Faison chooses Earth Tech for sewer design
By Bonnie Edwards
Published in News on September 3, 2004 2:22 PM
FAISON -- The town board has chosen Earth Tech to design its sewer plans, although one commissioner was concerned that the town had not sought bids for the work.
Town Commissioner Jane Hollingsworth cast the dissenting vote Wednesday night. Later, she said she had nothing against the engineer, but she was concerned that the town hadn't accepted bids.
"It's a matter of fairness," she said.
Earth Tech and the town's Public Works Department recommended replacing the lift station at a cost of $274,000 to comply with a state agreement to improve the sewer system.
Earth Tech is already applying for a matching grant to help pay for the project, said Mayor Bill Igoe. The state has given the town until December to say what it plans to do about the lift station.
"We really don't have a lot of choices," Igoe said. "We've got to do something."
The town's sewer upgrade is 85 percent complete, said Public Works Director Richard Cameron. Three things remain to be done. The town needs to transfer the sludge into a third lagoon; erect the pre-fab building, which is expected to arrive this month; and install the pumps, which are expected to arrive mid-October.
The water system upgrades are 95 percent complete. A little work is left to do in the retention tank, and a little electrical work remains in the walls.
In other business, the Duplin County Sheriff's Department can be expected to set up a license check Saturday in Faison, if a hurricane doesn't stop them.
Lawyers for the town and Rich Kaiser of R2 Communications are negotiating a contract for placing wireless Internet antennae on the water tower behind Town Hall. Town Attorney Garrett Ludlum told the board they need more time to work out some details.

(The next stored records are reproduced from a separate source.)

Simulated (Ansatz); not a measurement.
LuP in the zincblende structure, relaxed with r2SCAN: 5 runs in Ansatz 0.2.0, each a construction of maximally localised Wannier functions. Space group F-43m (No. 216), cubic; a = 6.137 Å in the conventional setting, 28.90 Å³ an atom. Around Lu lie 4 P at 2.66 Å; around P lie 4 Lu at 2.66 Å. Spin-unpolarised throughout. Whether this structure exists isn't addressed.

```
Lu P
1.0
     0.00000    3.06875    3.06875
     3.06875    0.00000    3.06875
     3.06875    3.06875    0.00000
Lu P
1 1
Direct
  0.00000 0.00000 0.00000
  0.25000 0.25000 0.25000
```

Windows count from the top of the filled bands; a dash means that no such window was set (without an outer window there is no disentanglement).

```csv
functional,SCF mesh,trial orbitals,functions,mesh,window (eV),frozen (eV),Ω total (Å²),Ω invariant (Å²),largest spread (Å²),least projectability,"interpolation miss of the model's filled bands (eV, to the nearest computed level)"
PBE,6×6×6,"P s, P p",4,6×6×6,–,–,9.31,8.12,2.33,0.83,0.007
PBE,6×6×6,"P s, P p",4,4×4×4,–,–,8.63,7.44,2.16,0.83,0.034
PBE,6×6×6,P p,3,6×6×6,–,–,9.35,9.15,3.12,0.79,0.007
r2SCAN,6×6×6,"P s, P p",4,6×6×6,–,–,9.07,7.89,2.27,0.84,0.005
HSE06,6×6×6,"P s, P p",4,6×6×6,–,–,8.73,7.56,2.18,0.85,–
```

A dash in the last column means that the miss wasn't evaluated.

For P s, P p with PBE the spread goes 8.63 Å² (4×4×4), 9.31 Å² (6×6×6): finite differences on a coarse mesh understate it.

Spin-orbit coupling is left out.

Igoe said he heard Sprint is working on providing DSL broadband Internet service in Faison, and Kaiser said he has heard Sprint has installed a fiber optics line from Newton Grove to Faison.
The town will waive privilege-license fees for vendors who come to Market Day on Oct. 23.
The event will be held to honor the town's agricultural heritage and the produce market in Faison, which was reportedly the largest in the country at one time.
Town Commissioner Ruby Hobbs informed the board there will be no Christmas Parade this year. If a parade planned for Market Day turns out well, she said, maybe that one can replace it.
The Faison Improvement Group is planning for the parade to begin the festival at the former produce market on N.C. 403 and proceed to the railroad tracks next to U.S. 117. There will be a temporary market at the tracks with an auctioneer and a brief opening ceremony to honor the six families who started the original produce market.
Faison will also order two more 20-mph speed limit signs from the state Department of Transportation to go with one the town has in storage. The three signs will be posted in Park Circle. Police Chief Danny Brock says the signs will help with traffic for ball games. Ludlum is to prepare an ordinance accordingly.
Mary Harrell of Warsaw submitted the winning bid of $850 for the town's old police car. The town received five bids in its second attempt to sell the car.
The town was going to re-pave about 200 feet of sidewalk along most of Main Street and part of a side street, but that is delayed until a detail is ironed out with the low bidder. The low bidder, Matthis Masonry of Warsaw, wants half of the money up front, and the town board rejects that.
Matthis offered to do the work for $19,250. Concrete Specialists of Mount Olive offered to do it for $21,489.
Town officials will negotiate with Matthis. The town will pay for the project out of its state transportation grant fund.